BEIJING—Bearded, bald and burly ex-soldier Wu Gan calls himself The Ultra Vulgar Butcher. He poses for online portraits brandishing knives in both hands that he says he’ll use to “slaughter the pigs” among local officials who’ve done wrong.
Since 2009, he championed a confrontational approach to compel police, local officials or the courts to address alleged unfairness in China. He traveled to remote communities to shame local authorities into doing the right thing.
His stunts included putting the likeness of a local official’s face on a naked mannequin and threatening to hold a funeral service for a top judge. When authorities held a fellow activist at a hotel, Wu had an open invitation for like-minded people to visit the detainee, prompting his release by jittery officials wary of a crowd.

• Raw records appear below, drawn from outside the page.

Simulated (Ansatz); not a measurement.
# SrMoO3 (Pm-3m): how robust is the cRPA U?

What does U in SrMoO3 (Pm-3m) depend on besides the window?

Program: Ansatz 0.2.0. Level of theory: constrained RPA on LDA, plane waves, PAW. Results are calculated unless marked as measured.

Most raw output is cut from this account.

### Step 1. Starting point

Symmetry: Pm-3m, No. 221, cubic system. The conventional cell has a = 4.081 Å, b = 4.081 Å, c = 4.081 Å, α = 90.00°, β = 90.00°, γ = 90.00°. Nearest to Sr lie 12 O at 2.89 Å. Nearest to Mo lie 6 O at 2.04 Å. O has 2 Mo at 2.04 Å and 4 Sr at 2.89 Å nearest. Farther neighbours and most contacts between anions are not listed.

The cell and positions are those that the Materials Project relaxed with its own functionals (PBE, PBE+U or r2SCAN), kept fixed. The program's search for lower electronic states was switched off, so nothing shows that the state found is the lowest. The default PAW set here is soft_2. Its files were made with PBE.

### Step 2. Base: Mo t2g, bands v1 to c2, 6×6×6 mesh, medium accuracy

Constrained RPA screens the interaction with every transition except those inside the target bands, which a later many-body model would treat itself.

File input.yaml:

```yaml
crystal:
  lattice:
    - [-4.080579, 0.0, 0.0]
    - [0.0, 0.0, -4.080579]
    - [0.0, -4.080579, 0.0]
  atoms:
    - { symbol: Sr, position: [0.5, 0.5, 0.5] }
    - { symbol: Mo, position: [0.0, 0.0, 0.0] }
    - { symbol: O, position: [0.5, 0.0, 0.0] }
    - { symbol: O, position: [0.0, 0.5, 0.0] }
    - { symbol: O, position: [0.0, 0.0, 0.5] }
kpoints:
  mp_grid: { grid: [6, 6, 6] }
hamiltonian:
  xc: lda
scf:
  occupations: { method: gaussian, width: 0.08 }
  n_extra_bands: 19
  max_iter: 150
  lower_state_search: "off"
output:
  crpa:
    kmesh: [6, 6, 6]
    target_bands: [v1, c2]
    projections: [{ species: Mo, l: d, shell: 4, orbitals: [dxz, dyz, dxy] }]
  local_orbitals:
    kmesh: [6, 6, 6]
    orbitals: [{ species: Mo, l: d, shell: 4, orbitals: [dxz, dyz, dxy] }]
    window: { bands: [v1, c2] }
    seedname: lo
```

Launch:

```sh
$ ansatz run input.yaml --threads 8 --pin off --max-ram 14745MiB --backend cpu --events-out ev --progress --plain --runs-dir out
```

“I don’t want to see policies being dictated by hooligans who will do harm to the nation. And so we go out there to help people, with the simple hope that our action will make this country a better place to live,” he said in a 2012 video he made for supporters in the event that he should ever disappear or be arrested.
That day has come. Wu was formally arrested this month, as part of a recent crackdown on a loosely allied group of more than 200 “rights-defender lawyers” and the activists associated with them. He is among dozens who remain detained and may eventually stand trial.
They are the latest group targeted by the Chinese Communist Party under leader Xi Jinping as it dismantles — one by one — any group with the potential to gain enough influence to threaten the Party’s monopoly on power. The Party also has launched campaigns since 2013 to hush influential online bloggers, and to lock up members of the New Citizens movement that had openly called for the regime to have greater accountability.
The Chinese regime has accused the lawyers of sabotaging the country’s legal system, including by arranging illegal demonstrations outside the court venues of cases they were involved with. The lawyers and activists argue that public action is sometimes necessary to get any justice at all in the largely Party-controlled courts.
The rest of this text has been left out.